Writing Feedback Online With Students



This fall I've been working on a new method for delivering comments on drafts of student papers.

I should mention, I'm not grading the drafts when I use this new method. I provide this feedback so my students can revise before turning stuff in for a grade. In my courses, this is the most extensive feedback I give.

This method-in-development has helped me deal with two issues I face when writing back to students.

Improving Feedback Clarity
Like many teachers, I have trouble knowing what students will take away from my feedback.
Some students read every comment. Some never read any at all. Some read too much into one comment and ignore the rest. Some misread the advice. Some think that they should get an A+ if they make each change suggested.

It's a messy exchange. The students have 'the-paper-they-think-they-wrote' in mind. I have a goal I want the students to aspire towards. The papers they write say one thing, but those papers are in the process of becoming something else.

It is a setting rife with opportunities for misinterpretation.


Getting Through Feedback
The second issue is more mundane. When I am sitting at home with a stack of papers to comment on, there is a temptation to spend the day on Reddit, or Facebook, or Kongregate, or anywhere else that isn't the next twenty drafts of essays waiting for comments.

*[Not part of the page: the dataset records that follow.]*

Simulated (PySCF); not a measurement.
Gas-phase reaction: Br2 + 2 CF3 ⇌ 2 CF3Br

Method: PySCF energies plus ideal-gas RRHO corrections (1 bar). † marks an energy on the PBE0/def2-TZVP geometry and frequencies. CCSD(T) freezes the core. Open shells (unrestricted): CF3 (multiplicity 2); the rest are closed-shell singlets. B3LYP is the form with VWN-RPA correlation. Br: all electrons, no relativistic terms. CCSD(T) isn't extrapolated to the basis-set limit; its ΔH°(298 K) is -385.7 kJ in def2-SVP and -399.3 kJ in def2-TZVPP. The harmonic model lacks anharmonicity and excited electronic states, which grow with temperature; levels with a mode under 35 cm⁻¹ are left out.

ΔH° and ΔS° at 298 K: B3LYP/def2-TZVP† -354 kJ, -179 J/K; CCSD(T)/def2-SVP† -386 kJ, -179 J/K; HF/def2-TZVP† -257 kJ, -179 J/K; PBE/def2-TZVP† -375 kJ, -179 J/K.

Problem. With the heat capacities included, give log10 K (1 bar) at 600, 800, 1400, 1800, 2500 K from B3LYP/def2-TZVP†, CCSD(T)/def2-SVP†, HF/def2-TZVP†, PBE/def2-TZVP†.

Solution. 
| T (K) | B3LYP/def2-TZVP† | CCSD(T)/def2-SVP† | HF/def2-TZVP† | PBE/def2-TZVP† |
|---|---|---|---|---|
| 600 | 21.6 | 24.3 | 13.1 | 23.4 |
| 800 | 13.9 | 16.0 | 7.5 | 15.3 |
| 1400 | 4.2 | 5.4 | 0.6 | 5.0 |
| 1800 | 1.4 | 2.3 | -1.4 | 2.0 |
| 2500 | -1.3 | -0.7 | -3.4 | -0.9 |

My solution involves bringing the student in on the process.

Here's what I do
I ask my students to throw the text of their drafts onto a Google Drive Document. I tell them not to worry about lost formatting - as this is just a draft.

Then I ask them to pick a time when they can be online along with me.

At the appointed time, we both go to the document. The student can see my comments as I post them, and any edits I make happen in "real time."

I comment on their papers while they're watching, and I invite them to respond to my comments as we work.

...and that's it really.

It sounds simple, and it is. The initial set up is a bit tricky, but I have small courses this term. That's made the piloting of this a lot easier.

With a scheduling spreadsheet open to the group, sign ups are easy enough. I give most students about 20 minutes of time. I give 30 minutes to L2 writers (students writing in their second language).

And I let Google Drive do the the technical work. I'm sure there are other platforms that could support this, but I just went with what was easiest for my students to access.

I can see this becoming something I research and write about in the near(ish) future, but for now I'm just hammering out the details.

I'd appreciate any thoughts or suggestions from my friends in composition and rhetoric.


2 comments:

Betsy G said...

Thanks for the great examples! I will be sharing this with my class ASAP.
Have you figured out a way to do something like Word's "track changes" in Google Docs? Sometimes I want to show students how I would edit a sentence or two in their paper, but can't get it so GDocs shows what changes I made (a different color for added text, lines through deleted text, etc.). It's a lot of work to try to format it myself.

Hogan said...

Yeah. Track changes would be nice. It looks like there was an add-on that people were excited about, but it has disappeared.

My short cut has been to Copy the old, paste it in following the old, change the text color and edit.

It isn't perfect, but it get the job done.

It should be noted that I only do this once in a great while.